Similar to Leonardo Fibonacci decoding the natural world’s pattern language, Form Based Codes are a meta tool that is supposed to derive order and efficiency in a developing metropolis. Architects and urban planners have boiled it down to The Transect—an illustration that expresses the ideal form of a region as it develops outward—from a very dense core all the way to natural area.
In between is where the ideal needs the most help. And this is why Form Based Code (FBC) was created—to find the most efficient use of space. In the middle of the Transect—recovering cities and the suburbs—FBCs are supposed to give rise to walkable urbanism, not the drive-thru development we see sprouting up on major commercial corridors.

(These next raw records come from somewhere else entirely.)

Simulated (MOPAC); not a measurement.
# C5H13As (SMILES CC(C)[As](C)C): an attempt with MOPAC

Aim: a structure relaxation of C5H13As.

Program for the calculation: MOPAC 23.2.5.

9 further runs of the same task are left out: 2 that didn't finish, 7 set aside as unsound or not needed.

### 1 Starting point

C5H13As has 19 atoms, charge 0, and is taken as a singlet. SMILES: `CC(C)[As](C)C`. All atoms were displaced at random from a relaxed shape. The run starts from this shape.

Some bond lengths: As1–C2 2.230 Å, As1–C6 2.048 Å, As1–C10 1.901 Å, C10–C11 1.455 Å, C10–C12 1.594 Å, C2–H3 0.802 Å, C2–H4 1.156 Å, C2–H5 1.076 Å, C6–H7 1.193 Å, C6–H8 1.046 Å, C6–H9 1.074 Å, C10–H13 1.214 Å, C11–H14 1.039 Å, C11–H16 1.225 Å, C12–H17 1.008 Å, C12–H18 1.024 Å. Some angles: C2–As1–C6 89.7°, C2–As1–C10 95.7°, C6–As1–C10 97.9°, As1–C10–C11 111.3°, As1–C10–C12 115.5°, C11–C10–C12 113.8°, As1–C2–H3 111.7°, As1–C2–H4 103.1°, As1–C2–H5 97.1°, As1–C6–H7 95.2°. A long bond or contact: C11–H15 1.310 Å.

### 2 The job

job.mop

To its critics and proponents alike, it achieves this hard-to-grasp goal by highly regulating how we build. FBCs can come in the form of an overlay, a Smart Code insert or, in the case of Flagstaff, Arizona and Hamden, Connecticut (and dozens of other cities) by throwing out their often complicated tome of a zoning code and starting over.
At Congress for New Urbanism, cities with FBCs discussed the challenge of getting walkable urbanism to come out the other end.
“Ninety percent of the time, if you don’t have clear regulations, the building won’t look very good because most builders orient toward suburban forms,” admits Emily Talen, a professor of urban planning at Arizona State University. “The objective of a form based code is to get a really good public realm.”
A good form based code starts with the street, Talen adds.
“Once you lay down something, it rules forever. If you want to be immortal, design a street.”
Even our ideal of urbanism, Broadway Avenue in New York City’s West Village, was once a cowpath, she says. “More important than height and frontage, having it be highly regulated slows it from being damaged.”
In stories from the frontlines, Mesa, Arizona adopted a form based code to tame the ugliness of its boom growth.
“We grew to 500,000 people fast and cheap,” said an official from Mesa. “We got in the habit of regulating what we didn’t want. Form based codes flip that. Tell people what you want. It can be simpler and quicker in the first place.”
In a strong market like Arlington, Virginia, it may be advantageous to control the pace and quality of development. “It took a while for developers to use (FBCs), even with lots of good incentives," a city official said. "FBCs are an excellent balancer to government corruption, because the average permit takes 2 years.”
In a weak or conservative or markets damaged by car-centric development, FBCs are sometimes dismissed as heavy handed attempts at producing new urbanism. CNU responds with examples of “market-responsive” FBCs, like Richardson, Texas, a wealthy suburb of Dallas that “wants to become more walkable and connected to transit...to remain attractive to employers in coming decades.” The city fast tracks development as long as the form based code is adhered to. Or, Twinsburg, Ohio where the city wants to tame two major state highways and develop a walkable downtown.
Hamden’s planning director thinks “it’s unrealistic to think of FBCs as anything but a political document—because people will try to derail it. Codes get so complicated. Six people who care about chickens can derail it. Focus on the big picture and let the chickens be chickens.”
The lesson is zoning codes are often not effective at producing what a community favors. When shown examples of beautiful, walkable town centers, people across the political spectrum choose that form over the conventional shopping center. Most people are disappointed to learn that their city’s zoning code will not allow for that form of walkable urbanism.
To get there we need a new community standard, says architect John Massengale. “Make a street like you have no earth moving equipment. So it doesn’t drop on the ground like a blanket. Right now it’s all engineering.”
Cities that are laid out on a small grid tend to successfully move traffic and provide pedestrianized space. Where cities have left over areas, they can designate it for public use. We need more traffic commissioners who think like New York City’s Janette Sadik Kahn, he adds, who are turning giant asphalt islands in Times Square in to ped plazas. “She says, ‘I’m not going to design streets for the car.’ In walkable towns, you need to slow speeds.”